Foreign contaminants in food products can be dangerous for consumers and can lead to costly product recalls for food manufacturers. Using magnetic separators, metal detectors, and X-ray inspection systems to detect and remove foreign materials from the process stream is critical to ensure that contaminated products do not end up on supermarket shelves.
To understand how detection and separation systems operate and their application in powder and bulk solids foods processes, Processing reached out to experts from three leading suppliers of these types of devices and systems: Industrial Magnetics, Inc. (IMI), a provider of permanent magnets and electromagnets based in Boyne, Michigan; Eriez, a Pennsylvania-based supplier of magnetic separation, metal detection, and material handling equipment; and Fortress Technology, a provider of metal detectors, X-ray systems, and checkweighers headquartered in Toronto, Ontario.
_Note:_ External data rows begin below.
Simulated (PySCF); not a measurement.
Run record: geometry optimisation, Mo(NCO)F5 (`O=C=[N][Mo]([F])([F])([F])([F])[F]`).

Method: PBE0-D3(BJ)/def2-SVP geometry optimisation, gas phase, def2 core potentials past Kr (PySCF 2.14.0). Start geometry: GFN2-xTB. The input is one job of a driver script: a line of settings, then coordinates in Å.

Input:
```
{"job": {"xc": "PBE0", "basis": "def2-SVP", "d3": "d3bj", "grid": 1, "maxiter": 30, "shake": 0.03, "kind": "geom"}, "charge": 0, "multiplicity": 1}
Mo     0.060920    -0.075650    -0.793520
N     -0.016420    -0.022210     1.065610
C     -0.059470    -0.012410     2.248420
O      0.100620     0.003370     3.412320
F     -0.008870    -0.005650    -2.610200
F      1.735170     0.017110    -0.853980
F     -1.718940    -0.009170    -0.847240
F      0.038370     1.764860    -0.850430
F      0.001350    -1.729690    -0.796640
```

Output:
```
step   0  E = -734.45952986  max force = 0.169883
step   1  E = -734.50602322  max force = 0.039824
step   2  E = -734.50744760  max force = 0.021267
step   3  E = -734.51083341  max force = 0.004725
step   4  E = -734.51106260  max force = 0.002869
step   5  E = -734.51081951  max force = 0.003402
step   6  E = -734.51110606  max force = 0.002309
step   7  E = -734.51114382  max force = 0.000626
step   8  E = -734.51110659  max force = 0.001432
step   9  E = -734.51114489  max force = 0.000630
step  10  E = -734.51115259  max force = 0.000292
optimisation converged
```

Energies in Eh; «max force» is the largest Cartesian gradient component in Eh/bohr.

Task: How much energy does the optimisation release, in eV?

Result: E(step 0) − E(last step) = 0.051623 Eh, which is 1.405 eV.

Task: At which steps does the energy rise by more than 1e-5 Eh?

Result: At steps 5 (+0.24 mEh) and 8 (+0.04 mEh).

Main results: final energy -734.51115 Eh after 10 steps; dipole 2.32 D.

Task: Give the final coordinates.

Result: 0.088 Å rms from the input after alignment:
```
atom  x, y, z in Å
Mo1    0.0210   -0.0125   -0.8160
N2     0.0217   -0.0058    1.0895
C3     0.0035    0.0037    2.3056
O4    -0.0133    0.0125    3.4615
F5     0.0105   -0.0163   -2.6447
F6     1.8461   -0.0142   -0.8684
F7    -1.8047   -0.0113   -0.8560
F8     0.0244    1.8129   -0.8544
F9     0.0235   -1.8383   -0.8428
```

According to Craig Lorei, global market manager — Light Industry at Eriez, the types and sources of foreign materials that can infiltrate bulk solid food processes vary significantly depending on the specific product being handled or produced. “Among the most prevalent types are metals, plastics, and wood,” Lorei says, “And they come from various sources, including incoming raw ingredients, machinery within the manufacturing plant, or even items inadvertently misplaced or introduced by personnel working in the facilities.”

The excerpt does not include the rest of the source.